6.6 Considerations in Video Environments

Audio and video/film have traditionally required synchronization for the purposes of achieving lip sync. Film and video are both discrete in that they have frames , and when audio was analog synchronizing to sufficient accuracy for lip sync caused no difficulty. Now that audio is also digital, it too is made up of discrete information and more accurate synchronizing with video becomes necessary. In environments where digital audio is used with video signals it is important for the audio sampling rate to be locked to the same master clock as the video reference. The same applies to timecode signals which may be used with digital audio and video equipment. A number of proposals exist for incorporating timecode within the standard two-channel interface, each of which has different merits, and these will be discussed below.

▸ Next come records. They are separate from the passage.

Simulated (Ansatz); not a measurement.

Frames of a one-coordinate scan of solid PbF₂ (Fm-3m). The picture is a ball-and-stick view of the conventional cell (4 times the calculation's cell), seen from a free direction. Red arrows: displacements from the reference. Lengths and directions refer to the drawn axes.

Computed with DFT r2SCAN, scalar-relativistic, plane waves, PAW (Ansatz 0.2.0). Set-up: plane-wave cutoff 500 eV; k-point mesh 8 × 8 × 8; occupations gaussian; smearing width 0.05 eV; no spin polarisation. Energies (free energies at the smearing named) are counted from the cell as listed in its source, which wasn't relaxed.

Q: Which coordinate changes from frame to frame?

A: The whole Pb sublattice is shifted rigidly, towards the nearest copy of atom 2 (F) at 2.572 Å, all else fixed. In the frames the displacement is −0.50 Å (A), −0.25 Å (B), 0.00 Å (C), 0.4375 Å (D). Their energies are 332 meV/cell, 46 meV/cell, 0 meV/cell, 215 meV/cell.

6.6.1 Relationships between Video Frame Rates and Audio Sampling Rates

People using the PAL or SECAM television systems are fortunate in that there is a simple integer relationship between the sampling frequency of 48 kHz used in digital audio systems for TV and the video frame rate of 25 Hz (there are 1920 samples per frame). There is also a simple relationship between the other standard sampling frequencies of 44.1 and 32 kHz and the PAL/SECAM frame rate, as was shown in Table 4.2. Users of NTSC TV systems (such as the USA and Japan) are less fortunate because the TV frame rate is 30/1.001 ( roughly 29.97) frames per second, resulting in a non-integer relationship with standard audio sampling frequencies. The sampling frequency of 44.056 kHz was introduced in early digital audio recording systems that used NTSC VTRs, as this resulted in an integer relationship with the frame rate. For a variety of historical reasons it is still quite common to encounter so-called 'pull-down' sampling frequencies in video environments using the NTSC frame rate, these being 1/1.001 times the standard sampling frequencies, which mainly serves to complicate matters.

The standard two-channel interface's channel status block structure repeats at 192 sample intervals, and in 48 kHz systems there are exactly ten audio interface frames per PAL/SECAM video frame, simplifying the synchronization of information contained in channel status with junctures in the TV signal and making possible the carrying of EBU timecode signals in channel status as described below.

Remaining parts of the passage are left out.